Most of the residents displaced by the hurricane were poor and now cope stoically as emergency relief measures become daily routine.

Seventeen months after the storm lashed Central America, dumping 25 inches of rain on denuded hillsides and triggeringmudslides that buried 10,000 alive, the El Trebol camp is now on the city bus route. Ms Fonseca has double-patched her plastic windows to keep out fumes from burning rubbish and sweeps the floor of her one-room hut twice daily.

After dark, she does not dare fetch water from the communal tap at the end of the alley because she feels threatened by the new gangs of young men carrying guns.
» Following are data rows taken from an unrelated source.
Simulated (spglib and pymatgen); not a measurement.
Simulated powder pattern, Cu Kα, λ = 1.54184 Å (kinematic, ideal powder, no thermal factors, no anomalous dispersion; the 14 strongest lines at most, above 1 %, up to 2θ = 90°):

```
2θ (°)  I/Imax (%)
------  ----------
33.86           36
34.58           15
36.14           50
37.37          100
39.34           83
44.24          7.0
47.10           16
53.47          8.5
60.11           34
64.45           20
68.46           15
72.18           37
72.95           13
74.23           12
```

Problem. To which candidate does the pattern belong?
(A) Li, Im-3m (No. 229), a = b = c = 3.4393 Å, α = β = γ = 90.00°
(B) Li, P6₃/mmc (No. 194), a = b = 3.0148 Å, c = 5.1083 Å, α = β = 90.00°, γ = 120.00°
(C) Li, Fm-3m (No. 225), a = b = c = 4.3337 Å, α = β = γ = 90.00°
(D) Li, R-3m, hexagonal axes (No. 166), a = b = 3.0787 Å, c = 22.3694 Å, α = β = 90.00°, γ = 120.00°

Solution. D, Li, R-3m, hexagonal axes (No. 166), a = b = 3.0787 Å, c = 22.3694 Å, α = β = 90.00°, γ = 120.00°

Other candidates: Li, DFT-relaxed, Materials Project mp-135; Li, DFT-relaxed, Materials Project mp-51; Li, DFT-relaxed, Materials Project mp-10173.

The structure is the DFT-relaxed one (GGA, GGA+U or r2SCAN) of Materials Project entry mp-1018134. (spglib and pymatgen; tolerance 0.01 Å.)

Recently, she pasted wallpaper of a brick design over the wallboards for a cosy illusion of permanence. This single mother does not envision a move in the near future.

In Honduras, three-quarters of the hurricane refugees have moved on from desperate survival camps such as El Trebol, but 30,000 still remain.

Aid pledges came from around the world in the wake of Hurricane Mitch and its 180mph winds that nearly blew away the economic future of Central America but as new disasters grab headlines, the funds are slow to materialise.

Government plans for irrigation canals and new roads leading away from the bloated cities to centres that are less landslide-prone have been put on hold as donations have become tied up in red tape. The aid agencies are wise to the ways of corrupt politicians who delay implementing rescue programmes and pocket the interest, and are keeping tighter control of the money.

To repair most of the damage from Hurricane Mitch would cost $5bn (£3bn) in Honduras alone, where the gross domestic product is just $7bn. "We'll just have to do what we can with the little that we have," said the Finance Minister, Gabriela Nunez.